Palestinians ready for the start of a new era of self-rule found their expectations dimmed Thursday when the machinery for transferring power ground forward at a snail's pace.
The anticipated end of nearly 27 years of Israeli occupation was coming more slowly than expected, largely because Palestinian police and other administrative bodies were not in place. PLO chairman Yasser Arafat asked Israel for at least four weeks to complete the transfer.The mood outside the installations, where Israeli troops were still stationed, swung from quiet discussions between soldiers and Palestinians about the impending withdrawal to rock-throwing by both sides.
Reports the Palestinians would take over one building Thursday on the Gaza waterfront failed to materialize, and the crowd waiting got a little surly.
"It's a symbolic gesture only - that won't change the quality of our life," said Rayid Kaour, a 21-year-old student from Beach Refugee Camp. "We don't want the first step. We want the following step."
At the complex housing the military headquarters and the jail, officers said the last prisoners left at 7 a.m. but would not specify who they were or how many.
Soldiers outside - one with "No one gets out of here alive" written on his bulletproof vest - chatted with Palestinians through the chain-link fence.
One Palestinian asked a soldier in Hebrew, "When are you leaving?" The soldier answered, "You have to ask the PLO, but for now it belongs to us."
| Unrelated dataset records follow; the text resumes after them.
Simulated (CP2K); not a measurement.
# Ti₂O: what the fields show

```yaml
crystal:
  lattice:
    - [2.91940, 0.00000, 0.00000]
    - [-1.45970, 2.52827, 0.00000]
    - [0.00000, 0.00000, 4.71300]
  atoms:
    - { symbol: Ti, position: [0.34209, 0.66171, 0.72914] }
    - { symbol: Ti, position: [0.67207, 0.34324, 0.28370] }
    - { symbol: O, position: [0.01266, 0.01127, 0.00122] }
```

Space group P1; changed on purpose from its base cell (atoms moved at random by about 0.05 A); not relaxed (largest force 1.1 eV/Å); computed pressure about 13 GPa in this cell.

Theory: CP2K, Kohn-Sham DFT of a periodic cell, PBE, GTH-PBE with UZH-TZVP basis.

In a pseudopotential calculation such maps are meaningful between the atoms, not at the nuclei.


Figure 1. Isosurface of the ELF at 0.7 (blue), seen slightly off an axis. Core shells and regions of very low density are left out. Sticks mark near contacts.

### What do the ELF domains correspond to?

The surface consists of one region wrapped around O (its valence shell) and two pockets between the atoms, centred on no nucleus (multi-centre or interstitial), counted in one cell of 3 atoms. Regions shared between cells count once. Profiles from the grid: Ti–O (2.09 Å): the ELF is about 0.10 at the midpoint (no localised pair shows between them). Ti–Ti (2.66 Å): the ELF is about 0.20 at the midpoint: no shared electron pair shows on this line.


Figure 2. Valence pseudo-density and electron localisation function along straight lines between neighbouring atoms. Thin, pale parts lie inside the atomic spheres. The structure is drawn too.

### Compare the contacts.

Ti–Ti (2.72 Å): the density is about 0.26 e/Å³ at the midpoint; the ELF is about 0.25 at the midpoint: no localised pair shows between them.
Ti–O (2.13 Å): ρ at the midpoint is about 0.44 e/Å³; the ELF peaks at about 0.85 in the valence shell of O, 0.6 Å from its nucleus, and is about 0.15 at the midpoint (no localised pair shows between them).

Palestinian youths hurled stones at a truck removing an electrical generator and lobbed rocks inside the fenced compound. Soldiers threw back brick-size chunks of rock and asphalt.
The Israel-Palestinian liaison committee met to begin working out a timetable for the transfer of army installations to the Palestinian police, but no immediate handovers were scheduled.
Israeli officials said they wanted to withdraw the soldiers from the Gaza Strip and West Bank region of Jericho within 10 days but would accede to Palestinian requests for more time.
In Cairo, Egypt, Nabil Shaath, the chief PLO negotiator, said that 6,000 Palestinian police officers would be deployed in Gaza and Jericho by the time Israel completes its withdrawal.
His comments appeared aimed at countering the Israeli contention that the Palestinians were not ready to take control.
Foreign Minister Shimon Peres, meanwhile, said that Israel would consider calls for further discussion of the issue of the size of Jericho and the police presence at the actual borders, but he considered the agreement final.
"What they are asked for is that there will be a possibility to discuss this further. But we have no obligation to give more," Peres said on Israel radio. "What we signed is final."
Palestinian officials said they expected several hundred prisoners to return to the Gaza Strip on Thursday, with some releases from Megiddo prison inside Israel already started. About 600 were released Wednesday after the agreement was signed by Prime Minister Yitzhak Rabin and Arafat in Cairo.
As part of the accord, Israel is to free 5,000 Palestinian inmates over the next five weeks - about half those held in Israeli jails. The two sides are still at odds over the PLO's demand for the freeing of militants from groups that oppose the peace agreement.